“I am working on the Project 8 experiment, with which we want to directly measure the neutrino mass. For this, we use the beta decay of tritium – an unstable hydrogen isotope – into a helium isotope, an electron, and a neutrino. Project 8 is backed by an international collaboration. In Mainz, we are investigating how to build a tritium source for the later experiment.”

Neutrinos are ubiquitous particles, and we have known about them for quite some time. In the Standard Model of Particle Physics, neutrinos have no mass at all – similar to light particles, the photons. However, experiments have proven that neutrinos do have mass.

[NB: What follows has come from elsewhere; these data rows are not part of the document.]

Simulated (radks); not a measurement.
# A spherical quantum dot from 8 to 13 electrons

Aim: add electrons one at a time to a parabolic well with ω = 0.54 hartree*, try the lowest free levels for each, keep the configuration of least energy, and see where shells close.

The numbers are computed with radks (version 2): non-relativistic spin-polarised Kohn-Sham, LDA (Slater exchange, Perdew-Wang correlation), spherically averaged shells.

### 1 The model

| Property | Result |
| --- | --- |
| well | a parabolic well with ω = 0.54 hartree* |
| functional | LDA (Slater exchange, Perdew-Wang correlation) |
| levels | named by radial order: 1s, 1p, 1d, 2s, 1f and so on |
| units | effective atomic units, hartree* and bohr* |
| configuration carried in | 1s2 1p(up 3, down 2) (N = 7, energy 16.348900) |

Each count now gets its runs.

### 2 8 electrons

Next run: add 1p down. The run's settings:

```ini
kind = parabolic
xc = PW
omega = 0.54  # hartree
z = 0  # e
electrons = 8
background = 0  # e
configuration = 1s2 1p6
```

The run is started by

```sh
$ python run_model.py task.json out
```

But why don’t we know the mass of neutrinos yet? Because they hardly interact with matter at all. That’s why we also call them ghost particles. So, we have to be very clever, and at Project 8, we came up with a new technique: CRES or Cyclotron Radiation Emission Spectroscopy. In this process, we measure the energy of the electrons produced during the beta decay of tritium via their orbital frequency in a magnetic field.

Using a mini-version of the experiment, we were already able to show that the CRES Technics Department works. We are currently developing a tritium source for the later large experiment. A special feature is that we need individual tritium atoms for this – which we generate from the splitting of tritium molecules. Since tritium is highly radioactive, we are initially developing a similar but safer source. For this, we use “normal” hydrogen in Mainz, which we can now break down very well into individual atoms. As soon as we are able to generate a beam from these hydrogen atoms, we can transfer the technique to tritium. The work we are doing now is part of a five-year research and development program that serves as the basis for the final Project 8 experiment.

Neutrino physics fascinates me because mass is such a fundamental property, and we don’t know it yet. What I particularly like about physics in Mainz is that even Bachelor students are intensively involved in current research projects. In this way, female students in particular can learn from role models very early on.”

Dr. Larisa Thorne is a postdoctoral researcher in the group of Prof. Dr. Martin Fertl. She came to neutrino physics rather by chance, after a detour via a nuclear physics topic. She received her doctoral degree with a thesis on the KATRIN neutrino experiment and began working as a postdoctoral researcher in Mainz two weeks after her doctoral examination in July 2021.